Hackerrank Gemstones Solution

Question

I'm looking for any possible improvements in terms of memory usage and speed, but really any advice is welcome.

Problem statement:

John has discovered various rocks. Each rock is composed of various elements, and each element is represented by a lower-case Latin letter from 'a' to 'z'. An element can be present multiple times in a rock. An element is called a gem-element if it occurs at least once in each of the rocks.

Given the list of rocks with their compositions, display the number of gem-elements that exist in those rocks.

Input Format

The first line consists of an integer, , the number of rocks. Each of the next lines contains a rock's composition. Each composition consists of lower-case letters of English alphabet.

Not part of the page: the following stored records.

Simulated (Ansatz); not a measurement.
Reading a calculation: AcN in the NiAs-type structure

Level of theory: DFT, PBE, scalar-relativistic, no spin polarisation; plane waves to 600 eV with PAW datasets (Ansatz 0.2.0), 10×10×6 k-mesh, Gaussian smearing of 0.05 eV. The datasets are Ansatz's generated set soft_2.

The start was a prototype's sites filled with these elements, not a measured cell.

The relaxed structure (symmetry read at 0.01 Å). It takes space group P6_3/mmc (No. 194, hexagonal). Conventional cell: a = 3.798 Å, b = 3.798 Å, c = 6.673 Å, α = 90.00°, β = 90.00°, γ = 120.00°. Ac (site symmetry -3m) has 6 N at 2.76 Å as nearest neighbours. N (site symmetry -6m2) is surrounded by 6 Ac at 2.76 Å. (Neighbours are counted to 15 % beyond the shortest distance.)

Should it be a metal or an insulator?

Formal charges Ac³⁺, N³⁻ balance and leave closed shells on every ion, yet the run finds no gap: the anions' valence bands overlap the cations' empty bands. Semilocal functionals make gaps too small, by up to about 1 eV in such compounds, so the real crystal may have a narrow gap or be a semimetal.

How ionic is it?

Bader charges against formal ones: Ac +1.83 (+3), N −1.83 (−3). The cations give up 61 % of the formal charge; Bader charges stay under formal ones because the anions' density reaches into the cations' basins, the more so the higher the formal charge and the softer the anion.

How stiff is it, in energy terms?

Constraints Each composition consists of only lower-case Latin letters ('a'-'z'). length of each composition

Output Format

Print the number of gem-elements that are common in these rocks. If there are none, print 0.

My code: Essentially I build N lists of True or False values (since the number of times the same element appears doesn't matter), and at the end just "and" them two by two using reduce to end up with a final list of True values for the elements that were True in each rock, and then just sum up the True values.

import sys
from functools import reduce

# this is just to get test cases input
N = int(input())
strings = []
for i in range(N):
    strings.append(input())

# actual implementation starts here
lists = [[False] * 26 for i in range(N)]

for i in range(N):
    for c in strings[i]:
        # ord() gives the ASCII value of a character
        lists[i][ord(c) - ord('a')] = True

final_list = reduce(lambda x, y: [x[i] and y[i] for i in range(26)], lists)

print(reduce(lambda x, y: x + y, final_list))

Answer 1

There are several ways you can save memory, where you’re storing more information than you really need. In some cases, way more information than you need.

If you only save what you need, you’ll reduce memory and get a performance benefit to boot!

Memory improvement #1

These three lines are wasting memory:

strings = []
for i in range(N):
    strings.append(input())

You don’t actually need to gather up all the rocks into a list – you’re only ever looking at one at a time. Although in this case it’s unlikely to matter, creating a list when you don’t need one is a bad antipattern.

You can rewrite your code to make the strings list unnecessary, thus saving memory, like so:

lists = [[False] * 26 for i in range(N)]

for i in range(N):
    rock = input()
    for c in rock:
        # ord() gives the ASCII value of a character
        lists[i][ord(c) - ord('a')] = True

Note that this also only features one for loop of length N, which will likely have a (small) benefit to performance.

Memory improvement #2

The lists variable (that’s not a great name, btw) is a 26 x N-sized matrix. Again, this has the potential to get quite large if you have lots of rocks, or lots of different elements. And you’re storing more data than you need to – all we’re interested in is which elements were present in each rock. A simpler way to store that would be something like:

rock_elements = []

for _ in range(N):
    rock = input()
    rock_elements.append(set(rock))

final_list = reduce(lambda x, y: [i in x and i in y for i in range(26)], lists)

Now the rock_elements list only contains the set of elements in each rock. We’re not provisioning lots of unwanted memory for small rocks.

Memory improvement #3

We’re still storing more information than we need. For example, suppose the first rock omits a, and every other rock contains a. Remembering that those later rocks contain a is pointless, because we know that a isn’t a gem-element.

So an even more efficient solution would be to keep a set of possible gem-elements, and throw elements away whenever we find a rock that doesn’t contain them. Like so:

import string

gem_elements = set(string.ascii_lowercase)

for _ in range(N):
    rock = input()
    gem_elements = gem_elements & set(rock)

print(len(gem_elements))

Now our gem_elements set will never be larger than the number of possible elements, and we’re only storing the data for one rock at a time. Much better!

And as a nice side benefit, we’ve got rid of the two calls to reduce(), which are:

• Generally not very Pythonic – idiomatic Python tends towards list comprehensions and similar rather than reduce() and map().
• Moderately expensive – I think at least \$O(N)\$ in the number of rocks?